At our most recent Women Leading Together breakfast, the discussion moved past the usual talk of parity and policy to ask something more fundamental: what truly drives women’s progress: the structures we work within, or the beliefs we hold about ourselves?
Our guest, Megan Dalla-Camina, author, researcher and one of the world’s leading voices on women’s leadership and wellbeing, brought a rare combination of evidence, empathy and lived experience to the discussion. After two decades in senior roles at IBM and PwC, Megan founded her own leadership company focused on helping women lead with purpose and clarity. Her book Women Rising examines not only the systemic barriers women face, but the internal narratives that quietly keep us from stepping forward.
Megan began with the stories we tell ourselves, the mental scripts that run beneath our achievements. “Every woman I coach has one,” she said. “A story about not being ready, not being enough, or not having time.” Her three-step process is deceptively simple: identify the story, ask is that true? and reframe it into something that creates possibility. It’s a framework that bridges insight and action – the point where awareness becomes agency.
The conversation then turned to vision. “Most women can tell you what their company’s purpose is,” Megan observed, “but not their own.” Without personal vision, she warned, we default to other people’s definitions of success. The invitation was clear: take the time to articulate what matters: to design a life around values, not velocity.
From an organisational perspective, Megan didn’t hold back. Citing a 2023 study, she noted that 76% of women will leave if their company fails to invest in their growth. The implication is stark: women don’t leave leadership, they leave environments that make leadership unsustainable. “If organisations want to retain women,” she said, “they need to invest in development that’s human, not performative.” And that includes male allies. “Real change requires partnership.”

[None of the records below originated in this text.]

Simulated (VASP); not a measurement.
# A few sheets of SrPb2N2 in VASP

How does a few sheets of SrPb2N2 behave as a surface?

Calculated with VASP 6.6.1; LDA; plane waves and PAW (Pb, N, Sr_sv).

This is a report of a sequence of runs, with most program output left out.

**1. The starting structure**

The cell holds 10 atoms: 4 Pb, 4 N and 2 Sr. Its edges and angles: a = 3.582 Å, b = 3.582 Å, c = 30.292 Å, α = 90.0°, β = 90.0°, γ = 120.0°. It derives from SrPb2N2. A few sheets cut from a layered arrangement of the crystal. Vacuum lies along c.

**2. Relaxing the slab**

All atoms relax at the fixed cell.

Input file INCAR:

What emerged most clearly is that women’s leadership is an economic and cultural necessity: organisations with more women in leadership outperform on innovation, engagement and decision-making. And yet, progress remains slow. “The structures haven’t yet caught up with the reality of women’s lives,” Megan said. The opportunity, and the responsibility, is to close that gap through how we work, lead and support each other every day.
Megan closed with a reminder that leadership begins with self-sustainability. Sleep, she said, is the ‘silver bullet’, Not an indulgence but infrastructure. Seven to nine hours of rest, along with a simple daily meditation practice, form the foundation for clarity and resilience. These are not wellness trends; they are the quiet disciplines of effective leadership.